A project hoping to restore ospreys to their former breeding grounds on the south coast of England has taken a major step. Eight osprey chicks have arrived in Poole Harbour, brought down from the rugged coast of Scotland. They will be the pioneers of a new project to reintroduce the once native species to the area, and aim to reverse the species’ decline.
The birds have been brought to Poole Harbour in Dorset as part of a five-year translocation project, which it is hoped will encourage the birds to once again begin breeding in the area. Persecuted by humans, ospreys no longer stop in Poole to breed.
Yesterday, the six-week-old chicks were taken to a secret nesting site, and already they make an impressive sight. As their orange eyes pierce through a highwayman’s mask, and they stretch their powerful, fish-catching talons, they are now getting ready to acclimatise to their new home.
While they settle in, the birds’ pens will be monitored by CCTV cameras. Within just a few weeks, they will be ready to begin their migration to Senegal, where they will likely stay until spring 2019. If the project is a success, the adult birds will return to Poole and establish a breeding ground.
The project has been brought to life by local charity Birds of Poole Harbour, Scottish charity the Roy Dennis Wildlife Foundation and wildlife camera company Wildlife Windows.
Paul Morton from local wildlife charity Birds of Poole Harbour said: “We’re so pleased to see the chicks finally arrive in Poole Harbour. It’s been a long few months waiting for this moment, so to see them in the pens has made the whole project very real now.”
The group has been overwhelmed by public support. A local fish restaurant, Storm, is sourcing, preparing, and storing the fresh fish needed to help the chicks fatten up before their release in August.
Coming home to roost
This project is a small part of the wider conservation recovery plan of ospreys in Western Europe and the Mediterranean. Across the region, the birds are being encouraged to return to areas where they have been persecuted by humans.
Roy Dennis said: “We are moving the birds to the best possible location given the abundance of fish found in Poole Harbour and the plethora of potential nest sites in the surrounding area.”
A vast supply of fish already makes an autumn visit to Poole Harbour an attractive prospect for a very small number of the birds, but they no longer stop to breed. Most males are faithful to their home and return there to breed, whereas females look for other ospreys they can join.
Paul Morton said: “These factors combined mean that the natural expansion of the species is very slow – often as little as 11 km per year. This project will help to significantly speed up this process and restore the osprey to the south coast, where we know that they were once a common sight.”
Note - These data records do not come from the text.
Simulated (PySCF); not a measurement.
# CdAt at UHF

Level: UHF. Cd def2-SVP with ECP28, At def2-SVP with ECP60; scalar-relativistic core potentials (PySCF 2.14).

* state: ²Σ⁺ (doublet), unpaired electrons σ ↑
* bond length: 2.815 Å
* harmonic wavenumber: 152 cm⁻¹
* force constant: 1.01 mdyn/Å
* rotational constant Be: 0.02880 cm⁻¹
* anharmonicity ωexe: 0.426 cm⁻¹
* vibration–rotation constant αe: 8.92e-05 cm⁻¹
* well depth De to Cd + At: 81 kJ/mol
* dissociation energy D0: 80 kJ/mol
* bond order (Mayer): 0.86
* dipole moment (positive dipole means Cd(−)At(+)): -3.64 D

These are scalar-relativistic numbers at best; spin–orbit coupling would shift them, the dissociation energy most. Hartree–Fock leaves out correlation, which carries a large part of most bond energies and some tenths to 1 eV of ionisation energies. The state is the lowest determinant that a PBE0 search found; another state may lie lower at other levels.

Wildlife organisations and individuals have spent the last eight years making efforts to encourage osprey to colonise Poole Harbour, by attracting adult birds to visit specific areas through artificial nesting platforms and decoy birds. This new venture takes a different approach - one which has already proved successful elsewhere.
A new lease of life
Strong and healthy chicks from Scotland were carefully selected by the Roy Dennis Foundation, who have been monitoring ospreys since the 1960s. Although the project means taking birds from their nests, there is a surprising side effect which gives a helping hand to nature.
Paul Morton from Birds of Poole Harbour explained that only the strongest birds are chosen, providing an opportunity for weaker birds to survive. In a nest of three chicks, the weakest would usually die, but by bringing the two stronger birds into the project, the weak chick is given a chance at life.
Tim Mackrill is involved with monitoring ospreys for the Roy Dennis Wildlife Foundation, and he has seen the human impact on nature first-hand. While monitoring nests, the team discovered a chick wrapped up in twine, which the mother had collected and used to build the nest. They freed the chick from its binding, and later the bird was strong enough to join a translocation project in the Basque Country.